News Americas, NEW YORK, NY, Mar. 23, 2023: Due to their high nutritional and versatility in preparation and ways to eat, avocados are the most-consumed tropical fruit in the world.   Much of this is due to US demand, where consumption has skyrocketed over the past 20 years. Average US per capita avocado consumption is 9 pounds a year, nearly 3 times that in Europe.

Along with increased US consumption has come increased imports, mostly from Mexico.   But avocado imports are also growing from other countries with which the US has free trade agreements, including Chile and Peru.   Driven by growing global demand, Peru’s avocado production has increased fourfold over the past 12 years.  While the majority of Peru’s exported avocados are sold in Europe, the country’s Hass avocado exports to the US increased by 46.4% in 2022.  Peruvian avocados now account for 10% of the US market’s avocado imports.

Avocados are an especially good fruit for rural farm communities.  Not only is demand increasing.  But avocados can be a high margin fruit.  While prices have dropped from the historical high of a couple of years ago, profits on avocados still exceed those on other fruit.

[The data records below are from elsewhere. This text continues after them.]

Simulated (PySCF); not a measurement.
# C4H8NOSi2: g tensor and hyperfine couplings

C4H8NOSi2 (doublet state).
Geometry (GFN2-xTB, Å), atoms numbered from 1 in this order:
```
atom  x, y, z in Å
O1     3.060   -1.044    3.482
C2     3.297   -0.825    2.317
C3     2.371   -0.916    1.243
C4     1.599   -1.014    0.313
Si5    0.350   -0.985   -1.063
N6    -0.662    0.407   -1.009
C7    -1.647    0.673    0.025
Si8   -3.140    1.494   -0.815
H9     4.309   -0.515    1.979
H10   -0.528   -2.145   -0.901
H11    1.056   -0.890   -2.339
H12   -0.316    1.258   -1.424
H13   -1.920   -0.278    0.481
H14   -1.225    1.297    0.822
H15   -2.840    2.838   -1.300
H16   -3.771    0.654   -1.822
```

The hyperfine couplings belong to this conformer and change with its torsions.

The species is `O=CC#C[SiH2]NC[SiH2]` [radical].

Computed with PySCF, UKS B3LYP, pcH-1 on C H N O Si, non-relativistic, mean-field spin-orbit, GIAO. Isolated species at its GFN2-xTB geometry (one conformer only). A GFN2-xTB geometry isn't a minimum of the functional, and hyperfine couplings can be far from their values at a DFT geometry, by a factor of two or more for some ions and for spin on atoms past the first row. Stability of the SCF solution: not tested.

A significant percentage of the drop in profits is due to higher fertilizer costs, driven by Russia’s invasion of Ukraine.  Growing avocados using sustainable techniques that minimize or eliminate chemical fertilizers and pesticides is one way to maintain higher profit margins. 

The benefits for family farmers derived from sustainable avocado production are evident in Peru’s Apurimac region, in the south-central part of the country.  Here, family farmers produce organic avocados to meet the demand of consumers all over the world. 

Take Candelaria Pillaca, who learned about a savings and credit program that development organization World Neighbors has run in Apurimac since 2007.  After depositing small amounts each month, Candelaria took out small loans at low interest to purchase and plant avocado trees. Along with the loans came education on organic fertilizer and pesticides, water conservation and basic accounting.  

Avocado sales have added $3,000 to Candelaria’s annual income.   This is substantial in both absolute and relative terms, particularly in rural Peru.   The added income has enabled Candelaria to pay back the savings and credit group loans and help support two of her children who attend university.  In addition to increasing her own standard of living, Candelaria can now provide her children with much greater opportunities than she has enjoyed.  

Avocados have enabled Candelaria and other farmers to break the cycle of poverty and build better lives for their families and communities.

EDITOR’S NOTE: Lionel Vigil is Regional Director for Latin America and the Caribbean at World Neighbors.